The participation on campus is growing, and next semester, the program is inviting students from other universities to join the conversation. As Robles and his students wrap up their annual DUDES week, he took a moment to reflect on recent events.
How have DUDES conversations changed since Trump took office?
I think what Trump did was put all of these messed up things that we as men do on a pedestal. Objectifying women. Saying horrible things about people in general. Utilizing power not to help others. It’s almost like everything that we had been working towards — finding your true self, being authentic with people, showing emotion and expressing yourself in a way that allows you to be free and happy — had just gone out the window after the election.

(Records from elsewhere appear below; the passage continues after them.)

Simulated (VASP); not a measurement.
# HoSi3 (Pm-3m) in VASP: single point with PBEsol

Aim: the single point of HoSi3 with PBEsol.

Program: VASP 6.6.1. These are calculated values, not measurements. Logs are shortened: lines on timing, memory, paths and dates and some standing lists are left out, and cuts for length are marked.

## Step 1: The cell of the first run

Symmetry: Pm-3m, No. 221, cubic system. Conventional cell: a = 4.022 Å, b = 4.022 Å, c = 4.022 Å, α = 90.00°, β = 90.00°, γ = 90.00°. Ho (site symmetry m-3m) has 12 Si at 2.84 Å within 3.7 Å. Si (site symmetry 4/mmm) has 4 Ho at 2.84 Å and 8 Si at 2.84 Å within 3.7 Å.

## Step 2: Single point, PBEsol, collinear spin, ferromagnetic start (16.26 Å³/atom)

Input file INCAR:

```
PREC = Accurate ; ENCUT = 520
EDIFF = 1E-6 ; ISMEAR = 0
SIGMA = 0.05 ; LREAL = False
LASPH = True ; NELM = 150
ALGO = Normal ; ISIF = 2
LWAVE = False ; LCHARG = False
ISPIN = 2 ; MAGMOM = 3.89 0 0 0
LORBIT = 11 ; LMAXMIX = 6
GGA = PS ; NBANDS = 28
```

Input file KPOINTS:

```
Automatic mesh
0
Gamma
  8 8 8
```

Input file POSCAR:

So right after the election, we had a talk about masculinity. For example, if we hear the term “locker room talk,” what does that mean? Because if it is objectifying women, if it is saying hateful slurs toward any individual, do you really want to be associated with that type of conversation?
Students are starting to question: “Is what’s being said only OK because no one puts a stop to what is being said?” It’s been interesting to see that, the students who are coming to these talks, who are coming to class, are starting to challenge perspectives that wouldn’t have been challenged before.
Do you talk about Harvey Weinstein and other recent reports of sexual assault in Hollywood, politics and elsewhere?
I don’t mention them [by name]. I think it’s a problem that men have in society overall — and if we only talk about certain people, does that then mean that there aren’t other people who may be also at fault for this kind of behavior? The issue is bigger than any one person.
We continue to find ways to talk about aggressive behavior, objectification of women, inciting violence with language. We talk about rejection.
In the last month, we’ve been able to talk about these things in a deeper way. It’s a huge problem in our society partly because there’s this notion that we don’t get taught that it’s OK when we lose. When people say no to us, we find other ways to get what we want — and that’s OK. It’s great to take that and apply it to goals, visions, things that you want to accomplish in your career.
But what’s not OK is in the ways that when we grow older, we then take this and apply it to people. It’s very different when you want, need and take a person.
How do you get students to open up?
It’s a lot about reflection — self-reflection on your own experiences. I grew up in a very masculine, hyper-masculine environment.
It’s about having difficult conversations, judgment free. We’ve had conversations that have gotten heated. Why do men cheat? Why is it OK for only women to show emotion?
I went this weekend to see that movie “Coco.” And there was this big huge guy sitting a couple seats next to me, and he was just bawling. And when he walked out, he walked out covering his face. Why is that wrong?
I think about these things, how they really play in society, and I bring them back to an educational setting. And students are very, very, very interested because they’re real-life situations.
What are some of the masculine perceptions that your students share?
There are so many. For example, everybody always picks the muscle car. Everybody always picks the Mustang or the Camaro, even the Range Rover, but never the Fiat or the Volkswagen or the Prius when you’re picking your dream car.
Why is that? Because you want to be seen as someone strong and powerful? Is that compensating for something else? That was mind-blowing for some students. We were talking about power and privilege in a conversation about hip hop and masculinity, and I brought up this example and they were like: “Huh? Whoa! That’s so true.”
What we do is, we ask questions. And it’s not to say that we’re going to change anyone’s mind. It’s to give perspective, see multiple perspectives, and then come up with values that make sense to your own person.
This interview was edited for length and clarity.